RIVM not certain Netherlands will have enough drinking water in 2030
It is uncertain whether the Netherlands will have enough water to produce drinking water in 2030, the National Institute for Public Health and the Environment (RIVM) said in a report commissioned by the Ministry of Infrastructure and Water Management, NRC reports.
In the reference year 2020, the drinking water companies extracted 1.3 billion cubic meters of surface- or groundwater, depending on the province. By 2030, the RIVM estimates they’ll need to extract an extra 102 million cubic meters of water. But all ten water companies in the Netherlands are facing a multitude of problems and are already struggling to meet the current requirements.
“For years, drinking water companies had the idea: we arranged it well. Now the system's limits have been reached,” RIVM researcher Robin van Leerdam said to NRC. “We see just enough drinking water capacity nationally, but there are already problems regionally.” Without immediate action by the national government, provinces, water boards, and consumers, drinking water companies won’t manage to extract the extra water needed by 2030, and there will be a shortage, the RIVM warned.
According to the RIVM, there are multiple bottlenecks. A growing population and economy increase the demand for drinking water, while drought has caused water scarcity. The surface water extracted by drinking water companies is increasingly often salinized or polluted, meaning they need to make “increasing efforts” to purify it with “increasingly more advanced methods.” That is expensive and loses water in the process.
Drinking water companies that extract groundwater have a permit to extract more water. But they are running up against nature conservation laws that restrict water extraction to keep water levels high in vulnerable areas or not to harm nature. Water companies are, therefore, looking for new extraction sites. But space is scarce in the Netherlands. The permit process is also slow and must weigh up other, often conflicting interests, the RIVIM said.
Four provinces - Gelderland, Overijssel, Groningen, and the western part of Zuid-Holland - already don’t have enough reserves available to guarantee immediate drinking water at peak times.

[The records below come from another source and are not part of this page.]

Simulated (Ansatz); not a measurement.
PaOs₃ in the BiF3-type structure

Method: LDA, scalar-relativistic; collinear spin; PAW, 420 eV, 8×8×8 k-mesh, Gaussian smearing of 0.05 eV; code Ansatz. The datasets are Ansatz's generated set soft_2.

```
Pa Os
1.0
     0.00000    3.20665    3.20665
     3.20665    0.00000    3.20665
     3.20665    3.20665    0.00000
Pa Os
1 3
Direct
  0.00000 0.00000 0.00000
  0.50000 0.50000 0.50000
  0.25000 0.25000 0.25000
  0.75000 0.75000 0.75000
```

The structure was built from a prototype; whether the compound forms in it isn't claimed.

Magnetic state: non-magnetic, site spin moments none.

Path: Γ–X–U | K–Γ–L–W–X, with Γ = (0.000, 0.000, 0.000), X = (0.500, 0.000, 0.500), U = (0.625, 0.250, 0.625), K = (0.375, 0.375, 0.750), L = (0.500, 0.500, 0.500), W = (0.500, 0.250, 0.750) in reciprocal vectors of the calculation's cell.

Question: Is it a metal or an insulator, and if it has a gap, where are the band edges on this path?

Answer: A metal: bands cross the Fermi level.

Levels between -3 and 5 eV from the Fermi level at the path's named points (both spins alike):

The RIVM urged the national government and provinces to take measures. Encourage consumers to use water sparingly, line up options to purchase drinking water abroad, retain water in wet periods instead of draining it, and speed up permit procedure, the RIVM suggested.
The drinking water companies already sounded the alarm about this in September but noticed little urgency among the governments, spokespersons for Vitens and Dunea said to NRC. “There are so many crises in the Netherlands that drinking water is apparently not at the top of the pile,” the Vitens spokesperson said. They feel supported by the RIVM research.